Tuesday, August 31, 2010

Vermont Environmental News, August 31, 2010

Sheffield wind project granted final permit | The Burlington Free Press
A Vermont Environmental Court judge has ruled that a 16-turbine wind-energy project is entitled to the final permits it needs to begin construction on Granby Mountain and Libby Hill in Sheffield. Judge Merideth Wright ordered several revisions in the construction stormwater permits issued to Vermont Wind, a subsidiary of Boston-based First Wind, but upheld those permits. Vermont Wind would be only the second such project to be constructed in Vermont. A commercial wind farm in Searsburg, in southern Vermont, was completed in 1997. If the company follows the permit conditions, there is no reason to expect that road-building and installation of the towers would degrade five small streams on the ridge, Wright concluded. (Disclosure: SDRS Represents First Wind in this matter).
Jay Peak Resort swaps land with state | The Burlington Free Press
Officials say a land swap at Jay Peak will protect hiking trails and benefit the mountain's ski resort.

Under the deal to be completed on Tuesday, Jay Peak Resort will get nearly 60 acres it now leases from the state. In exchange, the ski area will give up its lease on 418 acres in Jay State Forest and sell more than 150 acres to the state and the Green Mountain Club.

Officials say the exchange, which represents 10 years of work between the parties, will allow Jay to build a new base lodge and upgrade a ski lift and ensure that three and half miles of the Long Trail are permanently protected.
Lake Champlain cleanup dispute headed to EPA | The Burlington Free Press
A federal judge has rejected Vermont's request that he throw out a lawsuit seeking stricter limits on pollution of Lake Champlain.

U.S. District Judge William Sessions said the U.S. Environmental Protection Agency may reconsider its 2002 approval of the phosphorus pollution limits set by Vermont. If the EPA finds those limits inadequate, it could impose tougher ones.
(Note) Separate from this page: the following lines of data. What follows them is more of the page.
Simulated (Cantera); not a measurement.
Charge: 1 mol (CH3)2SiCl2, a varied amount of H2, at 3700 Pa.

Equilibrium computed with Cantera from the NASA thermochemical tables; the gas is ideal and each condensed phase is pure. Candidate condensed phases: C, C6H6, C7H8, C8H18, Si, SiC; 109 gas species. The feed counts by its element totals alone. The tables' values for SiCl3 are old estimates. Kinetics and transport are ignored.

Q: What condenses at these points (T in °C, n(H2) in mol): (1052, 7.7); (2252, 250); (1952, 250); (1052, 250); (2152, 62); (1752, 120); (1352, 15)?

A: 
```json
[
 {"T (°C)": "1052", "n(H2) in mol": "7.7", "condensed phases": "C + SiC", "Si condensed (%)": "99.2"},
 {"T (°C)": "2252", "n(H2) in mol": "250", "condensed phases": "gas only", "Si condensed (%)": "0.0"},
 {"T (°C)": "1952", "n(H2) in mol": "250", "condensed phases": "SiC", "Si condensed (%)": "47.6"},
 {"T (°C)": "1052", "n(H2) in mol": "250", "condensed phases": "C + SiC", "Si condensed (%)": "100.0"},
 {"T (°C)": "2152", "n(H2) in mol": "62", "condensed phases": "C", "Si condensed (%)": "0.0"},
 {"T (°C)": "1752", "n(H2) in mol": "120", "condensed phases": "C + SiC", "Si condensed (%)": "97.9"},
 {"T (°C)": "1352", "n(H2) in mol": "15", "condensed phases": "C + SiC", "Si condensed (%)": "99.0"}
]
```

Phosphorus is a plant nutrient found in human waste, animal manure and commercial fertilizer. It is the lake's primary pollutant, feeding weed growth and noxious algae blooms.
Food for thought: Vermont publisher teaches children about local, organic foods | Examiner.com
Since Vermont's Senator Leahy has played a key role in passing innovative changes to the Federal school lunch program, north central Vermont authors and illustrators at Radiant Hen Publishing are creating children's books that feed not only the mind, but teach about local, organic foods. The books can be found in schools, and even on the menu at Juniper's Restaurant in Lyndonville, Vt.